The ‘Big Data and Human Development’ incubator

I’m happy to announce the launch of an exciting and important new initiative that I am co-directing with my colleagues Iginio Gagliardone and Proochista Ariana: the Big Data and Human Development incubator.

We aim to investigate the potential uses of ‘big data’ for advancing human development and addressing equity gaps. We are establishing a cross-disciplinary and global network to map what data sources and techniques exist for harnessing new digital data and address persistent concerns regarding human development, inequity, exclusion, and participation.

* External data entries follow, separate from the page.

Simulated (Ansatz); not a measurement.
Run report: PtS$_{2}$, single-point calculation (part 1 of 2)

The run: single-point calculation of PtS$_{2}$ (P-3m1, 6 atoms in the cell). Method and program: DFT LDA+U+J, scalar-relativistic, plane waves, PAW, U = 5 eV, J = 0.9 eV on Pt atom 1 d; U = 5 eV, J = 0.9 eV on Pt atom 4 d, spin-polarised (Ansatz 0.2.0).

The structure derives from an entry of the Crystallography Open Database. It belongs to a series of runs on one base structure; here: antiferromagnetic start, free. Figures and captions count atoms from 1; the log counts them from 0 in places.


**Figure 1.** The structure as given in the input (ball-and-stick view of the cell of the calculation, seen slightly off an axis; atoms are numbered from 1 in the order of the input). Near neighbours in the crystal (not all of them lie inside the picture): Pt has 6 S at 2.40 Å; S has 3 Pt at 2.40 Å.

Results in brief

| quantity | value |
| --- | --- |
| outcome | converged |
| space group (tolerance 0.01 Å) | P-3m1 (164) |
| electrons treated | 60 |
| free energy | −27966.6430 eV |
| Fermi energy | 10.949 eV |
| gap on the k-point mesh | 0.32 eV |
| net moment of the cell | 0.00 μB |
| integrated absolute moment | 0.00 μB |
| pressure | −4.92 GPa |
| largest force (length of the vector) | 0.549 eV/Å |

The ultimate goal of this Incubator will be to stimulate policy-oriented research that seeks to understand:

  • what presences and absences of data tell us about issues of participation and exclusion;
  • what data tell us about gaps in human development: facilitating better decision-making and accountability in previously data-sparse environments;
  • what tools have emerged globally that can maximise citizen ownership of big data.

Initially, the Incubator will build a digital observatory to assess the potentials of different data sources for informing human development, linking to relevant data and metadata. Through the use of detailed case studies, and in collaboration with end-users in some of the countries that most need to access big data, the Incubator will aim to empirically illustrate some of the promises and perils of using big data to inform human development. Finally, the Incubator will bring together research and policy from both Global North and South to ensure that methodological knowledge about big data is appropriately mapped on to the interests of stakeholders, to achieve key development outcomes.

We hope for this to be a very inclusive initiative. Already, we have had important help in setting it up from David Peter Simon, Marco Haenssgen, and Cristina Golomoz; we are building a network of interested scholars based at the University of Oxford; and our next step will be to include practitioners, scholars, and interested parties from around the world. We want to make sure that the resources we put together, and the workshops we organise are shaped by the people that they will matter most to.